One aspect I love about traveling is contrasting my daily routines with what I would encounter abroad. Doing a Crossfit workout definitely qualifies as a routine that I can compare abroad. During my recent trip to Japan, I had a chance to visit Chikara Crossfit and experience this routine on the other side of the world.
First off, I was really fortunate Otoya and Tina allowed me to drop in. So Thanks Guys! I didn’t get a chance to meet the owner during my visit because he was visiting the States, but maybe next time we’ll meet up.
Like with anything on the other side of the world, nothing is going to be the same, well may be except for a Big Mac from McDonalds.
Chikara Crossfit was different at least for me because the sessions at Chikara Crossfit meets at 6:15 AM. I’ve never been on a schedule where I work out in the early morning hours, so on these visits, I had to get my ass out of bed and on right subway line.
My visits to their affiliate required running 400 meters. I have to say there’s something about running their 400 meter loop in the streets of Tokyo amongst Japanese business men and women walking to work in their crisp business attire.
You see, my home affiliate is based out of an industrial complex of a suburban town where running 400 meters is simply running 400 meters in the road and turning around amongst a suburban backdrop. At Chikira Crossfit, it’s running down the sidewalk, making a right at the bar on the corner, down the street until you see such and such sign where you then have to make another right and you’ll end up back at the box.
The funny thing is while you’re running, the locals don’t even seem to take notice of your exhausted presence until you accidentally bump into them, which I managed to do with a man walking out of a Family Mart(convenience store) despite the light pedestrian traffic.
Apart from running the streets as part of the WOD at Chakara Crossfit, I found the coaches and members awesome. The class sizes are relatively small(about 6 to 9 athletes) compared to what I’ve experienced with other CF affiliates.
The members consist of locals and expats from different countries working in Tokyo. I have to say this is one of my favorite parts of visiting Crossfit affiliates – a chance to say hello and chat with non-tourists.

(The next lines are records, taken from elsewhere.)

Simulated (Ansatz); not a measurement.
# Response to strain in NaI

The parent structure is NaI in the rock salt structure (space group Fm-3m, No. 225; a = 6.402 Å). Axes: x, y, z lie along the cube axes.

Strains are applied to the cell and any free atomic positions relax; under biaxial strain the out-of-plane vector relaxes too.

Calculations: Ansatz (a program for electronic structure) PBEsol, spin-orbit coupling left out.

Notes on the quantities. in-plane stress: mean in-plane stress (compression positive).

The sessions are conducted in English, but Otoya occasionally spoke his local tongue to emphasize some points with the Japanese members. Most members have family and work obligations so that the sessions are run on time to ensure members can meet their early morning obligations.
FINDING YOUR WAY
This box is easy to find. It’s located less than five minutes from the Akasaka-mitsuke stop on the Ginza line. Exit through Akasaka and make a left towards the Subway and McDonalds where you’re going to turn right. You’ll quickly learn the subways are the best way for getting around Tokyo. Driving is nearly impractical as parking is down right expensive. Additionally, the country drives on the left, which may be a bit, challenging if you’re not used to it.
Chikara Crossfit meets only in the morning. They do have some evening classes at a different location so please contact them about that. The reason why Chikara Crossfit meets only in the mornings is because they coexist with a pole-dancing studio.
It makes sense to share space to alleviate the burden of Tokyo’s high rent prices by sharing spaces. The downside of sharing the spaces particularly with a pole-dancing studio is the numerous dancing poles mounted throughout the space.
Despite the dancing poles, we’ve always worked around them without too much difficulty. In some cases, such as the warm-ups, the poles make for a convenient place for anchoring bands to aid in stretching.
Based on the pictures of toned women striking a pose on the dancing poles, I’m tempted to make my way there during the evening hours. Hey man, their brochure and website stated that both men and women are welcome for their free intro class. So perhaps the next post will be about their Chikara CF’s counterparts.
Lastly, “chikira” means power in Japanese, in case you’re wondering.